You are here: Home - News -

Lenders requesting ‘unnecessary, duplicated and irrelevant’ data

by:
  • 05/04/2017
  • 0
Lenders requesting ‘unnecessary, duplicated and irrelevant’ data
Four in ten brokers rank the usability of lenders’ portals as average to very poor despite improvements in the functionality of lender systems, according to research by IRESS.

While progress had been made in many areas of lender technology, brokers reported it was still taking too long to input client applications – three quarters said it was taking up to an hour, and the remainder said it was taking between one and two hours.

The technology firm said this indicated poor usability and that intermediaries were questioning some of the data being requested by lenders as unnecessary, duplicated and irrelevant.

IRESS principal mortgage consultant Henry Woodcock (pictured) told Mortgage Solutions that some systems repeated questions which was simply a design flaw.

“Some systems do ask the same questions at different stages when the adviser has already keyed-in the same data – the two parts are two different systems not passing the data over,” he said.

“Better systems will proactively ask about lending into retirement where relevant but others are very dumb and need to make the customer experience better.

“Some lenders still capture data that’s going to be used to cross sell insurance. If I’m a broker there for a mortgage why do I care about insurance?” he added.

 

Broker and lender action

 

IRESS-survey-01The research also highlighted the continued reliance on phone calls when discussing cases – with only 40% of brokers saying they were able to complete an average case in three calls or fewer.

Woodcock suggested this required a change in approach from lenders and intermediaries.

“If the systems were good enough they wouldn’t have to make all those calls” he said.

“The technology is not really fully mature for brokers to be confident in it. Also, brokers have been around for a long time and some lenders who have spent a lot of money are still getting a lot of calls.

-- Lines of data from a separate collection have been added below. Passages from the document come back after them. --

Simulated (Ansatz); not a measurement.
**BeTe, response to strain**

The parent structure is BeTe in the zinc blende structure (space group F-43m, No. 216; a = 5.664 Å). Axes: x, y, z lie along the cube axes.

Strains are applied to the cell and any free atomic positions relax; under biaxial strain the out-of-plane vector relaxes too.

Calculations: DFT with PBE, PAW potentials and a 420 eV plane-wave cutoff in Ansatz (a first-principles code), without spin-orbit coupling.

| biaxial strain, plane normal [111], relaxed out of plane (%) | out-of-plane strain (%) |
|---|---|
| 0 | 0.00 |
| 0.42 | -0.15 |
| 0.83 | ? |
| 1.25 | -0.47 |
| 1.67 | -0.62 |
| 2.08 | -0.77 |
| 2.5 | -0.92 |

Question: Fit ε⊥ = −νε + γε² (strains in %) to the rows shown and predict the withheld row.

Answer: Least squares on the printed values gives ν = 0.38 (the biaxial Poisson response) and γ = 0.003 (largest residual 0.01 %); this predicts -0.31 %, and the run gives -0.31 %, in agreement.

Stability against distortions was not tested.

“They need to change the way they engage brokers and have to induce to brokers to use it to bridge the difference,” he added

 

Good alignment

However, lenders are generally aligning themselves well with broker priorities:

  • 89% of lenders now offer scan and attach at point of sale, up from 75% last year,
  • 59% of lenders provide an online single status view of all cases, up from 44% in 2016,
  • 85% of lenders provide real-time case tracking, compared to 75% last year,
  • 70% of lenders provide online dashboard summaries, up from 38% in 2016.

But Woodcock added that they needed to focus more on the overall experience and usability.

“Clever lenders see the whole experience – they join the whole process up. They look at whole journey not just getting in offer out in one day,” he said.

“Yes lenders are improving – some have improved functionality in a number of areas including decision in principle.

“But many brokers still find systems difficult to use,” he added.